In His gracious goodness, God has seen to it that what He had revealed for the salvation of all nations would abide perpetually in its full integrity and be handed on to all generations. Therefore Christ the Lord in whom the full revelation of the supreme God is brought to completion (see Cor. 1:20; 3:13; 4:6), commissioned the Apostles to preach to all (people) that Gospel which is the source of all saving truth and moral teaching, (cf. Matt. 28:19-20, and Mark 16:15; Council of Trent, session IV, Decree on Scriptural Canons: Denzinger 783 (1501).) and to impart to them heavenly gifts.

Christ completed the plan for salvation, and God ensures that what is necessary for salvation has been and will be maintained as a heavenly grace for human beings of all ages. The New Testament/Apostolic era is thus summed up as follows:

This Gospel had been promised in former times through the prophets, and Christ Himself had fulfilled it and promulgated it with His lips. This commission was faithfully fulfilled by the Apostles who, by their oral preaching, by example, and by observances handed on what they had received from the lips of Christ, from living with Him, and from what He did, or what they had learned through the prompting of the Holy Spirit. The commission was fulfilled, too, by those Apostles and apostolic (witnesses) who under the inspiration of the same Holy Spirit committed the message of salvation to writing. (cf. Council of Trent, loc. cit.; First Vatican Council, session III, Dogmatic Constitution on the Catholic Faith, Chap. 2, "On revelation:" Denzinger 1787 (3005).)

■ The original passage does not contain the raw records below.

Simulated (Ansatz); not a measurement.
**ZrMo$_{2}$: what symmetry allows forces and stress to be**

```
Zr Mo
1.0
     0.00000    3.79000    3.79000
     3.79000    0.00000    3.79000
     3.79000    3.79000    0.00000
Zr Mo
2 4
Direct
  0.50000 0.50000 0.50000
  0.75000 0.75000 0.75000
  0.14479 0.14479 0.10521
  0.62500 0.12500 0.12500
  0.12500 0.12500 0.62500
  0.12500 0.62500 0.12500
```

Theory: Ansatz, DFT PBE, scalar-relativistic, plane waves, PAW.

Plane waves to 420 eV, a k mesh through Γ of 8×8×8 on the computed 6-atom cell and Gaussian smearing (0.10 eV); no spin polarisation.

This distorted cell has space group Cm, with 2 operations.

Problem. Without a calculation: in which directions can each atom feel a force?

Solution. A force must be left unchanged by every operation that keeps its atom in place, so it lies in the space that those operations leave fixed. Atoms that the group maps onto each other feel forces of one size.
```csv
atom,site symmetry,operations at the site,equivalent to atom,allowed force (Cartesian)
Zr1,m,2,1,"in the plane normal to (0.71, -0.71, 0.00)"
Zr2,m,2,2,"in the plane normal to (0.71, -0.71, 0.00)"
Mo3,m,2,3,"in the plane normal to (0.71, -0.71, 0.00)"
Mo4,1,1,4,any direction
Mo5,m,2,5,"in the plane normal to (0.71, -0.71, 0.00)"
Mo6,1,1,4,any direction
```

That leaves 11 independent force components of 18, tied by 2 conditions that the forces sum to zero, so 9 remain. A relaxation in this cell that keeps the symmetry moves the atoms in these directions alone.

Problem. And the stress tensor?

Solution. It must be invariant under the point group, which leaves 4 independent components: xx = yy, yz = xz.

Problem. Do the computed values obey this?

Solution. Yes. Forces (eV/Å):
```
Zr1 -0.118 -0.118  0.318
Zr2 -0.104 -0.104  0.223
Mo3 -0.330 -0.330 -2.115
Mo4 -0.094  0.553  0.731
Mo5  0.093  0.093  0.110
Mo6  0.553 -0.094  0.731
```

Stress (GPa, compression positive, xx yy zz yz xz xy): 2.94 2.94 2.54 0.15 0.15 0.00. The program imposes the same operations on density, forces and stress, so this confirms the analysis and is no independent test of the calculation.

The role of the episcopacy in this is succinctly defined:

But in order to keep the Gospel forever whole and alive within the Church, the Apostles left bishops as their successors, "handing over" to them "the authority to teach in their own place."(St. Irenaeus, "Against Heretics" III, 3, 1: PG 7, 848; Harvey, 2, p. 9.)

And this handed-down tradition, along with the entirety of the Bible, is described as a reality in which we see a reflection of God. Suggested here also is that we see something of ourselves in these traditions:

This sacred tradition, therefore, and Sacred Scripture of both the Old and New Testaments are like a mirror in which the pilgrim Church on earth looks at God, from whom she has received everything, until she is brought finally to see Him as He is, face to face (see 1 John 3:2).